Debate grows over future of CUSMA
KCJ Media Group staff
December 11, 2025

Canadian News
Canadian agricultural organizations have delivered a formal and unified message to Ottawa calling for the Canada–United States–Mexico Agreement (CUSMA) to remain intact. In a December 8 letter signed by 98 groups spanning cattle, pork, dairy, poultry, aquaculture, food processing and equipment-manufacturing sectors, the industry stressed that the deal’s existing provisions must be preserved and the agreement renewed for its full 16-year term.
These organizations argued that CUSMA has been fundamental in establishing a stable and integrated North American agricultural market. They pointed to the surge in agri-food trade under CUSMA, which industry sources value at roughly 400 billion as of 2023, as evidence of the deal’s importance for trade, rural economies and food security.
Supporters pointed to the parts of CUSMA that cover food safety rules, biotech standards, product testing requirements and the process used to settle trade disputes. They said these sections help keep regulations clear, based on science and consistent across all three countries, giving farmers and processors the confidence to invest and sell their products across the border.

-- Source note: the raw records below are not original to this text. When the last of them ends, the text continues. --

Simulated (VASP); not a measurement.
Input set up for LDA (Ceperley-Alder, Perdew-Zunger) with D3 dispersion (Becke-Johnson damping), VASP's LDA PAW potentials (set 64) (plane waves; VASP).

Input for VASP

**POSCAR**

Notably, however, several prominent crop-sector groups — representing grains, oilseeds and pulses — opted not to sign the letter. Their reluctance stemmed from concerns that a blanket call for no changes could lock in protections favoring supply-managed sectors (like dairy and poultry), limiting flexibility for future trade reforms and making it more difficult to negotiate changes that would enhance export competitiveness.
As the 2026 review of CUSMA gets closer, the division shows a clear disagreement within the farm sector. Some groups want the deal left alone to keep trade steady, while others say Canada needs room to adjust the rules as markets and export conditions change.